I am scraping text data off a pdf using python. There is a common pattern that contains the data I need that begins with a numerical pattern and ends with a string pattern. I need to capture all the text, including the patterns using a regular expression.
I have a regular expression that works when I import the data by going pdf to txt and reading the text in. When I use PyPDF2 to extract the text from the pdf pages, the regular expression fails.
The data stream looks like this
Filed: 8/21/2022\nEntered: 10/21/2022\nDischarged: 01/23/2023\nClosed: 01/30/2023\n17-55018- \nQRTbk 7 Windows PC\n OS:xxx\nRole: AdminHubertson
The start point is the 17-55018- string which I have a regex that works:
[0-9]{2}-[0-9]{5}-
The end point is the Role: Admin which is unique enough to compile.

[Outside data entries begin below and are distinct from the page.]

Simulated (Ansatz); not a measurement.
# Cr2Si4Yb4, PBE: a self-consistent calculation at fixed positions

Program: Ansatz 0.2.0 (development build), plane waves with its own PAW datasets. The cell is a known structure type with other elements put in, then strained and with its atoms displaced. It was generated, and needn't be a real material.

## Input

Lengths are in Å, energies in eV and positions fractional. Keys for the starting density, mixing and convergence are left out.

I have tried a number of capture methods using lookaheads to get the text I need. These methods I have tested on regex101 and they work but I cannot get them to work
Some patterns I have tried:
[0-9]{2}-[0-9]{5}-\s(\n(?!Role)(.*))*Role: Admin
[0-9]{2}-[0-9]{5}-\.(.*?)Role: Admin
[0-9]{2}-[0-9]{5}-.*(?=Role).*Role: Admin
>Solution :
Try this one:
\d{2}\-\d{5}.*?Role:\sAdmin